From global mantra to local results: scaling up impact on nutrition

From global mantra to local results: scaling up impact on nutrition

The Transform Nutrition consortium recently reviewed approaches to scaling up impact on nutrition, and a number of elements repeatedly emerged as key factors. First, the starting point for most successful large-scale programs (such as Progresa-Opportunidades in Mexico and Alive & Thrive in Bangladesh) was not any one intervention per se, but rather a discussion and ultimately a shared vision of what large-scale impact actually looks like. Second, successful scale-up usually requires that program designers match the characteristics of interventions with the dynamic context, explicitly recognizing the need for adaptation and flexibility over time and space. Such experiences usually involved an explicit focus on contexts—socioeconomic, institutional, political, cultural—at different levels from households up to districts and beyond. Program designers proactively pursued scaling up through defined strategies that went well beyond the quantitative (scaling out) aspects, to also consider functional, organizational, and even political scaling. These strategies recognized key drivers and catalysts, including nutrition champions (such as Santiago Levy, the main architect of the Progresa-Oportunidades anti-poverty program in Mexico). They also recognized and anticipated potential barriers and developed approaches to circumvent them. For example, the use of mass media in Alive and Thrive in Bangladesh was central to a supportive social environment for promoted behaviors. Most scaling strategies were premised on the need to develop operational and strategic capacities over time to support scale-up, and the need for adequate, stable, and flexible financing.
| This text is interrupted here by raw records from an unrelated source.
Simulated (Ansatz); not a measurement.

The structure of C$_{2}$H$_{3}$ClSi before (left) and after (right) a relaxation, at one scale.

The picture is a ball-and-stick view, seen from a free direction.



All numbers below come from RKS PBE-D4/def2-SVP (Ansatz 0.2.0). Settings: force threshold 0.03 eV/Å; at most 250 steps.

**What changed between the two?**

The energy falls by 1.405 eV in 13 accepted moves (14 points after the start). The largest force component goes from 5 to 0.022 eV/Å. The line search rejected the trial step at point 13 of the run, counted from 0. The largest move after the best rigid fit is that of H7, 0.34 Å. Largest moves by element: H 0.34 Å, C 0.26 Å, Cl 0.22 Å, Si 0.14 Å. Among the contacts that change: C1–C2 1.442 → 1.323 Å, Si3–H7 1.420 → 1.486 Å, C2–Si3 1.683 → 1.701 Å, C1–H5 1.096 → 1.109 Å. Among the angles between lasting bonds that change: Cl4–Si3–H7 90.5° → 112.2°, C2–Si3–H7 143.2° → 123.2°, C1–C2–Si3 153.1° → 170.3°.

Governance was also a pivotal concern in many reviewed programs. Structures and processes are needed to ensure accountability and facilitate an open and transparent monitoring and learning culture. The review called for more and better research on scaling up impact on nutrition as many countries start to grapple with the nuts and bolts of implementing plans of action. More experiential learning (such as through “stories of change”) and a better sharing of lessons across contexts and countries is needed. Many successful large-scale nutrition programs of the past have had several of the key scaling elements described here. They have tended to focus mainly on nutrition-specific interventions, with good reason. But a new focus that also encompasses nutrition-sensitive development and the role of leadership and enabling policy environments is a new imperative for nutrition.This in turn will require a massive ramp-up in capacity. A growing cadre of nutrition champions is needed, supported by strengthened organizational capacity. Some countries have successfully established and funded strong national institutions to support the operationalization and scaling of nutrition—shining examples include the National Institute of Public Health in Mexico, the Institute of Nutrition in Mahidol University in Thailand, and the icddr,b in Bangladesh—but more are needed. “Scaling up” has become the mantra in international nutrition in recent years. To turn words to actions, talk to walk, a learning culture is needed in which lessons from the past are shared and used better.